PowerVR Series8XT: pushing power efficiency to the next level

Last year, Imagination announced Furian, our newest graphics architecture and the first major update for PowerVR since 2012. This introduction marks a significant step in satisfying the ever increasing demands for more device performance, especially for new use cases such as AR, VR and AI, while keeping PowerVR at the top of the pile for power efficiency and performance in embedded GPUs.
Furian was designed with scalability in mind, ensuring that performance and area efficiency remain consistent regardless of the number of scalable processing units (SPUs) that are laid down. In this post, we will be focussing specifically on the power efficiency of the architecture and how this ensures that it remains ahead of rivals designs for performance per watt.
Furian IguanaFollowing the arrival of the Furian architecture, we announced the first Furian-based core available for licence – the PowerVR GT8525 and we have now announced the PowerVR GT8540 – a four cluster variant aimed at the premium mobile and automotive markets.
Compared to the multi-core designs currently shipping in high-end smartphones and tablets, the single scalable processing unit (SPU) – containing what we describe as two-clusters, in the PowerVR GT8525 could be considered a fairly modest option to launch as the first GPU available to licence. However, it should not be underestimated. The performance of this single SPU design is a testament to how far Furian has moved the game on.
This is because by far the bulk of the potential smartphone market is in the category that some parts of the industry refer to as ‘super-mid’. As technology enthusiasts that make industry-leading graphics designs, we at Imagination are always going to be fans of premium products. Indeed, many of us carry high-end devices in our pockets featuring no-compromise performance. However, these types of devices are undoubtedly expensive and increasingly it can be argued that for most people lower-cost, more sensibly priced devices, offer enough capability for almost everyone. In large part this precisely down to GPUs such as the PowerVR GT8525.

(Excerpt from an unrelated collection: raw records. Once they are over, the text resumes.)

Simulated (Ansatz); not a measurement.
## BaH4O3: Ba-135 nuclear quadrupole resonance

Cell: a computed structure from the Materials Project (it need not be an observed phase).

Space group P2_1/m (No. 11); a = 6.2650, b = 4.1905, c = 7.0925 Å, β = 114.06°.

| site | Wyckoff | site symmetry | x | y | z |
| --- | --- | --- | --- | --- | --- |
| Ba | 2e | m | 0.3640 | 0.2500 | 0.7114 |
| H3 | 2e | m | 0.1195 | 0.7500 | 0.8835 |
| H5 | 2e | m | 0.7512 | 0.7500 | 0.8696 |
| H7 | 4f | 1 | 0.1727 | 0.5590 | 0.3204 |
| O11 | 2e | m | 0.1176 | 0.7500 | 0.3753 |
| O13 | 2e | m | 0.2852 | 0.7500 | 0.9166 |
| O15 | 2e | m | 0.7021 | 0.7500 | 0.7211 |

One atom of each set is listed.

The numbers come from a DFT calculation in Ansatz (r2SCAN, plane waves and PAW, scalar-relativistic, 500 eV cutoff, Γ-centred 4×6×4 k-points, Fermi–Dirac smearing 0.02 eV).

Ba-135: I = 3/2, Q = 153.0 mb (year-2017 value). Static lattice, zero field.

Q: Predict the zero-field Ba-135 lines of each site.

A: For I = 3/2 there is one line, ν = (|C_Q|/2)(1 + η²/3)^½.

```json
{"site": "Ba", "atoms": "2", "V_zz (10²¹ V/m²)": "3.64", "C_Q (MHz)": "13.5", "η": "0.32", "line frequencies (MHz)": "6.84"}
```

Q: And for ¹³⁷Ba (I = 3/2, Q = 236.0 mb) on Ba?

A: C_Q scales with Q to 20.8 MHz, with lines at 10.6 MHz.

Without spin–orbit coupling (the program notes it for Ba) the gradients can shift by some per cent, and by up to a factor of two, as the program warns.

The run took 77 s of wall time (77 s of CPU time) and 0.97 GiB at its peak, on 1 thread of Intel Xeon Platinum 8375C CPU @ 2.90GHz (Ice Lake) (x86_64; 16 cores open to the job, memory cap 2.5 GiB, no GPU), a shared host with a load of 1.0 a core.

For many, a sensibly priced device offers enough power to comfortably handle day-to-day tasks, such as browsing the web, checking social media, and also playing visually complex games smoothly. They are even good enough for users to dabble in new types of experiences such as AR, VR and AI-based applications. What’s more, the SoCs in mid-range devices don’t traditionally use leading-edge manufacturing processes, which will limit the power budget they can spend, and thus the use of a smaller GPU will be preferable. That being the case, this makes the release of the PowerVR GT8525 an ideal GPU for SoC vendors to license, thanks to its ideal balance between efficiency and performance.
Architected for efficiency
What really enables us to stay ahead of the curve when it comes to power efficiency, though, are the changes and enhancements in Furian that build on the work already done with Rogue. These changes were made to optimise internal efficiency, which inherently has the benefits of offering more performance for a given power consumption point.
Furian overall architecture
 
More efficient SPU
One of the changes is inside the scalable processing units, which have been re-architected to be more area efficient with much higher utilisation of the Arithmetic Logic Unit (ALU). As the block diagram above indicates, the texture unit now has its own cache, ensuring that it doesn’t have to compete with the Unified Shading Clusters (USCs) for access to the data – the result is higher throughput efficiency with lower power. The texture unit now delivers double the fill-rate over the previous design at eight pixels per clock, for only a modest increase in area.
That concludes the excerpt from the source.